Current account deficit falls to 14-year low
WASHINGTON — Big gains in exports and overseas investment income narrowed the current account deficit to the lowest level in 14 years in the October-December quarter.
The imbalance fell to $81.1 billion in the fourth quarter, down from $96.4 billion in the July-September quarter, the Commerce Department said on Wednesday. That's the smallest gap since the third quarter of 1999.
The current account is the country's broadest measure of trade, covering not only goods and services, but also investment flows. A smaller trade deficit usually means that U.S. companies are producing more to meet domestic and overseas demand.
Goods exports rose 1.9 percent to $405.4 billion, driven by higher overseas sales of petroleum and agricultural products.
Americans received $206.1 billion in overseas income, mostly from investments, a 4.3 percent increase from the previous quarter. Payments to overseas owners of U.S. assets rose 2.4 percent to $137.8 billion. That helped push the U.S. income surplus to $64.4 billion.
As a percentage of the U.S. economy, the current account deficit declined to 1.9 percent, the lowest since the third quarter of 1997.
Two trends have helped narrow the gap in the past several years. The United States has benefited from an oil and gas boom because new drilling technologies have made it feasible to drill in states such as North Dakota and Pennsylvania.
That has pushed down the trade deficit by boosting petroleum exports and lowering oil imports. The deficit in goods and services trade fell to a four-year low in November. It has widened slightly since then.
Secondly, low U.S. interest rates have reduced the payments foreigners have received on their holdings of U.S. Treasury bonds and other investments. Meanwhile, the payments that Americans receive on overseas investments have risen, boosting the nation's investment surplus.

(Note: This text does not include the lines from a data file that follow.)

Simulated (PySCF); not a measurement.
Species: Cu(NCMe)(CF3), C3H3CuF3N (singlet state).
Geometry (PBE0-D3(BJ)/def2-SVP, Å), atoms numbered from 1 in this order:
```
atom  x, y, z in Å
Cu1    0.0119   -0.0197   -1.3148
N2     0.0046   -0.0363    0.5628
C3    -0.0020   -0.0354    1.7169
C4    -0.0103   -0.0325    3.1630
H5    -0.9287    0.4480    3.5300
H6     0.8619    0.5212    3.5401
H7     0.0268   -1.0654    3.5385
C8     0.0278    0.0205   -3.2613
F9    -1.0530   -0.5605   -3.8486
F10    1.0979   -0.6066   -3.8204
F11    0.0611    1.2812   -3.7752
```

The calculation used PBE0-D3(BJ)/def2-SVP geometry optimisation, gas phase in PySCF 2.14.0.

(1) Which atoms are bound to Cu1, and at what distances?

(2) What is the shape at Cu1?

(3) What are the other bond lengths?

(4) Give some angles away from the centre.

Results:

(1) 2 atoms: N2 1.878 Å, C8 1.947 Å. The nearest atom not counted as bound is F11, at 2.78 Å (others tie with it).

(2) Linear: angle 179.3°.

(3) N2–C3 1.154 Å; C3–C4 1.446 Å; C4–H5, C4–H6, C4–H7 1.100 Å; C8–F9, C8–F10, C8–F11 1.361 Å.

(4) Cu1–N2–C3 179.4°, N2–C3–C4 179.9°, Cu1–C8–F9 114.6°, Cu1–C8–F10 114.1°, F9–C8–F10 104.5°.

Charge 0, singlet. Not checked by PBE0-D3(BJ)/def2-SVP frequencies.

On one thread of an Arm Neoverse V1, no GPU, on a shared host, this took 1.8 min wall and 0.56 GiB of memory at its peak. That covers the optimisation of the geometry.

The monthly trade deficit (merchandise and services) widened a bit in January, as Americans imported more food, machinery and petroleum.
The economy grew at a 2.4 percent annual pace in the final three months of last year, down from a healthy 4.1 percent rate in the July-September quarter.
Growth will likely weaken in the current January-March quarter, to about 2 percent, but most economists expect it will then pick up to a 3 percent pace for the rest of the year.